Vienna is hard to describe by words and you’ll understand why as soon as you arrive there. Adjectives such as: wonderful, gorgeous, luminous, incredible or mesmerising are not enough. This city in northeastern Austria is a mixture of the imperial heritage left by many years of powerful dynasties and innovations created by artists, architects, entrepreneurs and hipsters. Everybody can discover Vienna in their own way – by choosing the best from this immensity of culture, history, traditions and new ideas.
Here are some attractions that you may not want to miss while visiting Vienna for the first time.
The Natural History Museum
It’s not easy to choose one best museum from hundreds of them in the whole city. Each offers different experiences, histories and memories – from the Mozarthaus Vienna and the Strauss Museum to the Vienna Observatory, the Globe Museum or the Esperanto Museum.
However, if you were to pick only one for your first visit in Vienna, it is definitely worth seeing the Natural History Museum. Even if you are not a museum-lover, you will probably spend at least a few hours there.
Opened in 1889, the Museum presents a rich collection of heritage of several austrian monarchs, installed in 39 exhibition halls. The most impressive collection is the one of various species of birds, animals, insects, dinosaurs and stones, which is why even kids love that place. The Museum is also famous for its biggest and oldest public exhibition of meteorites, including even the one from Mars, called “Tissint”. You will also see some unique objects such as the Venus from Villendorf or gigantic skeletons of dinosaurs!
What’s more, you will have a chance to see the Digital Planetarium, which offers fascinating virtual space trips to the Milky Way and Saturn.

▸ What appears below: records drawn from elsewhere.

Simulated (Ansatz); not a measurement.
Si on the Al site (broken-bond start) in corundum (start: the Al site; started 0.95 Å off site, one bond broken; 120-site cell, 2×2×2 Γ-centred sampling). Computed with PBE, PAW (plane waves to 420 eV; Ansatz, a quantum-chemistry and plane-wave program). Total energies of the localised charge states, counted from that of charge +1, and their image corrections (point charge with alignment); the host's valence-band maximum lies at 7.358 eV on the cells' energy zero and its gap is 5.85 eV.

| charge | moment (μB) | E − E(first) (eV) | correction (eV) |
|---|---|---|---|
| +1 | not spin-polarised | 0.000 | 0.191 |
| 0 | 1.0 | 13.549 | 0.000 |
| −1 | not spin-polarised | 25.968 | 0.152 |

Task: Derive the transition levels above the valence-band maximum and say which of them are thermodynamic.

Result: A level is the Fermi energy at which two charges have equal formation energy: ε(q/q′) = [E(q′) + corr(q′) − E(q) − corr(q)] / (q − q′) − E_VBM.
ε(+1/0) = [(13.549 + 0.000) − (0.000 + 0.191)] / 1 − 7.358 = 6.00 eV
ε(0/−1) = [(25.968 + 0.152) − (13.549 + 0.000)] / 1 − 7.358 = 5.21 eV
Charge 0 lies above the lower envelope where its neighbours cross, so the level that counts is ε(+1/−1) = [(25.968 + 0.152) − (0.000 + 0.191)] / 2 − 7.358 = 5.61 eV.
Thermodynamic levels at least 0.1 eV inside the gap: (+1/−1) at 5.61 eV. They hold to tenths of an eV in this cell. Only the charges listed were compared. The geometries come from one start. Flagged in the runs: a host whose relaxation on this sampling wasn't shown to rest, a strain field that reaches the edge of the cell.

There are different tours and workshops for groups and individuals organized in the Museum everyday. It includes guided tours with a dinner at the roof of the museum or even a night at the museum ending in the morning with delicious breakfast!
Wednesday – Monday: 9:00 AM – 6:30 PM
The Prater Park
The legendary Prater Park (Wiener Prater) is located between Danube and Donaukanal. It’s the oldest amusement park in the world, opened in 1897. However, it is not only its history, that attracts so many people, but also the unforgettable experience offered to its visitors. The most popular objects inside are the Wiener Riesenrad Ferris wheel (65 meters high!) and the giant roundabout called Praterum (117 meters high!) from which you can admire breathtaking views.
There are as many as 250 different attractions for kids and adults. It includes roller coasters, roundabouts, big wheels, gokarts, a haunted house, the Madame Tussauds, the Museum of Chocolate, restaurants, cafes and many many more.
Every evening this place turns into a big celebration of lights, laughs, screams and music. Although the Park is an absolute legend of the city, it is so big, that nobody waits for a long time for their desired attractions.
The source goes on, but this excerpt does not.